Shoestring Travelers

Culinary Travel Adventures

beef chelo kebab

Food for us is an important part of experiencing a travel destination. We enjoy travel and food but sometimes too much of the latter. Food adds richness to our memories of a place and over time we've developed a pretty adventurous taste as we sampled a wide range of gastronomic fare.

We normally prefer to eat at home but whenever we travel we always look forward to sampling a particular destination's cuisine. Our first overseas trip was to the Middle East and our first meal was in a Filipino restaurant because we were a bit apprehensive about trying Middle Eastern food. Fortunately our Filipino guests took us to a variety of Arabic and Indian restaurants and to our surprise we ended up really enjoying the experience. We're raving fans of Middle Eastern and South Asian cuisine ever since and have become more adventurous with food.

hummus on a plate
Hummus dip on a plate; this is normally served with pita bread.

As dedicated shoestring travelers, however, we realized we need not go to expensive restaurants for the best in travel cuisine. Some of the best dishes we've sampled were literally from the streets. Asia is home to some of the best street foods in the planet. Our street culinary adventures in Bangkok, Chiang Mai, Jakarta, Hanoi and Ho Chi Minh City are proof enough of this. We even got to enjoy Sabrett hot dogs on New York's busy streets.

bahn mi or Vietnamese baguettes at a Vietnamese restaurant
Bahn mi or Vietnamese baguette.

And then there's exotic food. As a native of Pateros, home of the famous balut, Leo is no stranger to strange food. To our surprise though we discovered that balut did not originate from the Philippines but seems to have come from China and spread to such places as Vietnam and Cambodia, perhaps even before southern Chinese immigrants took it with them to the Philippines. We even ate a Vietnamese balut made from quail's egg.
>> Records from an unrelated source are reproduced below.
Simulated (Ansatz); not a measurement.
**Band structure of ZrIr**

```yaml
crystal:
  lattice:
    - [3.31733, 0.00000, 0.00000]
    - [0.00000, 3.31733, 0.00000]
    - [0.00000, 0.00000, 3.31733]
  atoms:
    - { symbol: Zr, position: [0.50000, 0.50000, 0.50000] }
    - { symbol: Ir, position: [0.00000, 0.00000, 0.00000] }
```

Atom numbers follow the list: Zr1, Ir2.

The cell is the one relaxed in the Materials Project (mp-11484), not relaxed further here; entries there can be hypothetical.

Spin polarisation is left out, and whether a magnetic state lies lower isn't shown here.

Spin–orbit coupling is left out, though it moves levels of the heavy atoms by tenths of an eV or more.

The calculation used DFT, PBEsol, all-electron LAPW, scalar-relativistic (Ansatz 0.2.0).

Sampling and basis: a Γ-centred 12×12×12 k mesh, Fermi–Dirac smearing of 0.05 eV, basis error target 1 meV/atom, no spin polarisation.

bahn mi or Vietnamese baguettes at a Vietnamese restaurant
Banh Xeo: Vietnamese crepes.

Some of the stuff we tried weren't that bad – many were actually edible and some even tasted good – such as deep fried locusts in Thailand and dog meat cooked rendang-style in Indonesia. But we could only go so far when it came to eating scorpions and huge cockroach-looking bugs (perhaps they were really roaches after all).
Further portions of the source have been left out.